In Search of a Narrative
My girlhood had
been spent in Naini Tal, in a world typical of a north Indian colonial hill
station. This world consisted of elite Anglicized boarding schools, modern
hotels, horse-riding, yachting, polo tournaments and picnics. It
belonged to a culture that was a fluffy pancake tossed out of a western kitchen
and patted down on one that was rooted in age-old pahari traditions and the folklore
of a mountainous terrain that for centuries had allowed for subsistence culture alone.
Though I had schooled here, I had not really known the Kumaon hills at all.
Yet, growing in me was a need to understand something apart from the pristine
beauty of these hills or my own youthful memories in a boarding school. Oddly
enough, it was an illness fifteen years ago, and subsequent convalescence that spurred me to seek out an excuse to be up in the hills again. To smell the sweet crisp mountain
air again and to discover them anew. But i needed a reason to be there, an excuse to spend time in the hills. I was a researcher in search of a story, a writer seeking narrative--but what could it be--I did not know enough about the hills really. In my
formative years, local Kumaoni history and folklore weren’t part of school
curricula as that of far-off Europe such as the Crusades, Renaissance and the
British Industrial Revolution were.So what did I really know about Kumaon?

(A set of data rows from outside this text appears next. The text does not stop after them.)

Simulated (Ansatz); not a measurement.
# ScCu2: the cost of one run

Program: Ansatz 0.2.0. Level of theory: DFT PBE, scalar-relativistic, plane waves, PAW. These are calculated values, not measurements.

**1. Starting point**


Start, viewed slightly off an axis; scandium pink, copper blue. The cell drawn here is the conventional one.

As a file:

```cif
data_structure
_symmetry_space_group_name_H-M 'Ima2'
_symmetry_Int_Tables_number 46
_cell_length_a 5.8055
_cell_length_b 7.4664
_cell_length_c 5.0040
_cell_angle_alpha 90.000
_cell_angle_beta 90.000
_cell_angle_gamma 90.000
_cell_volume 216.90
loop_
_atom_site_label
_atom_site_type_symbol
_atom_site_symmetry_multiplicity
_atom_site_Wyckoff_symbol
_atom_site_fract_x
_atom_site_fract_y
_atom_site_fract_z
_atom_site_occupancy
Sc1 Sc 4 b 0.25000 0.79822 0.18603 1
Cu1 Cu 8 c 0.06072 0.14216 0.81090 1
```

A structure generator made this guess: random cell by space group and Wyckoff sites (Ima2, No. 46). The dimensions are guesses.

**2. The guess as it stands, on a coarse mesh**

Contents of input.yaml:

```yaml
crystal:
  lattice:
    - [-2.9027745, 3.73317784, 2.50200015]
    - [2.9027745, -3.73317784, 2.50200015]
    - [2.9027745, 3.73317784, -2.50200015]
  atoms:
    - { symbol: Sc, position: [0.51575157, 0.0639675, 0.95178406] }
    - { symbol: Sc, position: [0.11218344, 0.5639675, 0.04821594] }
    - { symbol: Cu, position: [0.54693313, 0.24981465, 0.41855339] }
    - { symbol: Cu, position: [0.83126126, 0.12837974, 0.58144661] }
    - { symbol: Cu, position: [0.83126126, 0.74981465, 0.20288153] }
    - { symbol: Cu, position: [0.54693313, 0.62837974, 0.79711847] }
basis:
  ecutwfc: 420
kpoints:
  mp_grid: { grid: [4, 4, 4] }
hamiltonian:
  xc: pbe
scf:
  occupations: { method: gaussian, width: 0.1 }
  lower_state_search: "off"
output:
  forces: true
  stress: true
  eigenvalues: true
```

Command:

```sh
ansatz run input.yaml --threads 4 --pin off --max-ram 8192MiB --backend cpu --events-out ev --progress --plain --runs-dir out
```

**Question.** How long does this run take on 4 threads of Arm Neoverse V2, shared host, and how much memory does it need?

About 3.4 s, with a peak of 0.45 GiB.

I quickly realized I would have to look beyond the worlds that I had inhabited
thus far and bypass all that I had been previously familiar with. I would have
to also ignore the colonial traditions that had been slow to wear off in the
first few decades after India’s independence and look for what had long lain
beneath. This involved observing the underpinnings in the life of the
ubiquitous pahari seen at every other bend of the hill road. Wearing a
black topi and a black jacket, a black umbrella tucked under his arm,
and a saffron and rice tilak encrusted on his forehead, he could be
spotted sitting on his haunches smoking a bidi, or on a bench at a chai
shop. All I knew was that he was
part of the industrious workforce of the U.P. plains, meeting his family’s
needs by sending money orders back home. Almost till the 1980’s, every
government office in Uttar Pradesh had a Kumaoni clerk, every dhabha, a
Kumaoni chotu and every hostel, guest house, institution or office, a
guard called Bahadur as the Nepalis who came to the plains via the routes of
Kali Kumaon were called. Little more was then known.
Catching the Ranikhet Express
from Old Delhi Station, as I had once caught the Kathgodam Express from
Lucknow, with a steam engine decorated with painted ‘Homeward Bounds’ made by
school boarders, I plummeted straight to the last railhead of Kathgodam. The
train has always been an overnighter, broad gauge or narrow gauge, since the
early years of colonial rule when it stopped at Lal Kuan. You fell asleep in
the summer heat and dust of the plains only to wake up to spy that compelling
sight of the mountains in the distance in the morning. In a short story I had
once written called ‘Coming Home’, I had described just such a train journey:
It was early
morning by the time the train drew in. Before dawn broke he would be at the
window. He would gaze out of the heavy iron bars of the old first-class
compartment, ready to catch the first rays of light as they pushed back the
charcoal of the night sky. The smell of soot hit his nostrils and flecks got
into his eyes, but he fluttered his eyelids and thrust his face as far out as
he could to feel the fine fresh wind blowing against him. He would look closely
at the landscape to see if he could spot distant hills, afraid the train might
have been cheating on him and all the while pulling in the opposite
direction……….
At Kathgodam, a choice awaited me; buses
and taxis plying to Naini Tal, Bhim Tal, Almora, Kausani, Pithoragarh….where
was I headed? And who could my travelling companion be? Someone I could spar
with or unburden my fledgling thoughts upon?